Crimean storm causes environmental disaster

A storm in the Crimea has sunk four freighters and an oil tanker, spilling thousands of tonnes of fuel oil, sparking fears of a major environmental disaster.

The force of the storm was so great it snapped the tanker in half, with the crew being washed ashore in the stern section on Sunday several miles from the bow.

The wrecked Russian tanker, Volganeft-139, spilled up to 2,000 tonnes of fuel oil.

It had been anchored outside the Ukrainian port of Kerch in the Azov Sea, body of water attached to the Black Sea by environmentally sensitive straits when the accident occurred.

The crew had taken refuge in the virtually landlocked sea in the hope of avoiding the worst of the weather.

The ship was carrying 4,000 tonnes of heavy fuel oil at when it was wrecked, and official estimates suggest up to half of this was spilled

Three of the other sunken ships were carrying cargoes of sulphur while the fourth was loaded with scrap metal.

Several sailors are missing and, by Monday, three bodies had been found.

The affected area is home to porpoises and forms part of the migration route used by water fowl escaping the harsh Siberian winter.

While the quantity of leaked oil is not of the magnitude of the notorious Exxon Valdez and Prestige spills, environmentalists have warned that the sensitive location could mean that the impact is extremely serious.

Fuel oil is heavier than water and will sink to the seabed, making the clean-up operation difficult.

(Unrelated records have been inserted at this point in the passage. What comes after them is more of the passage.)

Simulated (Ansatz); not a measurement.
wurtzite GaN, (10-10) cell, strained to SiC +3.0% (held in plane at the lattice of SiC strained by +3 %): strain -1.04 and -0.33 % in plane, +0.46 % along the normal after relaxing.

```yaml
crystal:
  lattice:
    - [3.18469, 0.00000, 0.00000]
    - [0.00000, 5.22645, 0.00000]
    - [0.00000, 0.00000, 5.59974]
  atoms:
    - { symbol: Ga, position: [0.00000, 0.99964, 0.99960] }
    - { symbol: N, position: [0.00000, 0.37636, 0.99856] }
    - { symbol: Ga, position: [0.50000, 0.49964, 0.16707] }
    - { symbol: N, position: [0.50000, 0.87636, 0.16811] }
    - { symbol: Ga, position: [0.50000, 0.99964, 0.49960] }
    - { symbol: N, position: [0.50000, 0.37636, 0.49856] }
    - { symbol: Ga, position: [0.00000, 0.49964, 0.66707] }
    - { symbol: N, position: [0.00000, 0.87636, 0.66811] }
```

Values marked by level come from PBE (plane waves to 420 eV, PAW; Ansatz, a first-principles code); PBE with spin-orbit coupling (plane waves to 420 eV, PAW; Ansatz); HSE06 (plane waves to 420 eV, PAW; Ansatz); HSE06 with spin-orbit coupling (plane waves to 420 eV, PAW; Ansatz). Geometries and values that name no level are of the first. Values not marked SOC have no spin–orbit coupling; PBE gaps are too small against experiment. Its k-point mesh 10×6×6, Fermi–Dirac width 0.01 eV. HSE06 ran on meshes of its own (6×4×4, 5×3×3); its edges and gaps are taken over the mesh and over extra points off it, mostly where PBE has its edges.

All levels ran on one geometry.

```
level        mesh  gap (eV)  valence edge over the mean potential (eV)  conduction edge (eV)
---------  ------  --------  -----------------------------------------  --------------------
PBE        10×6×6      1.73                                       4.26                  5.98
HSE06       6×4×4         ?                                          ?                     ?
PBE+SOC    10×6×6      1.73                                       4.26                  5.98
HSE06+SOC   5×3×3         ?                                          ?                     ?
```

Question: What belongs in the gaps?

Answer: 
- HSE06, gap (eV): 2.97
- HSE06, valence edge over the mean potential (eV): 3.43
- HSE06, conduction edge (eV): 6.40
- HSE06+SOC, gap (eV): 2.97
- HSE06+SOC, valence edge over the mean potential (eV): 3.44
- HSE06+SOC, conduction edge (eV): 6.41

Conservation NGO the WWF has said the full impact of the spill will not be known for some time, with the organisation’s programme director, Guillermo Castilleja saying: “The eco-system in this area has been degraded in the past by other spills and pollutants, and this latest spill will be a further setback..”

The organisation also said it hoped the incident would act as a catalyst for the adoption of tighter controls on oil operations in the region and greater co-operation between Russia and the Ukraine in responding to emergencies.

The storm also caused power cuts across vast swathes of the Crimea.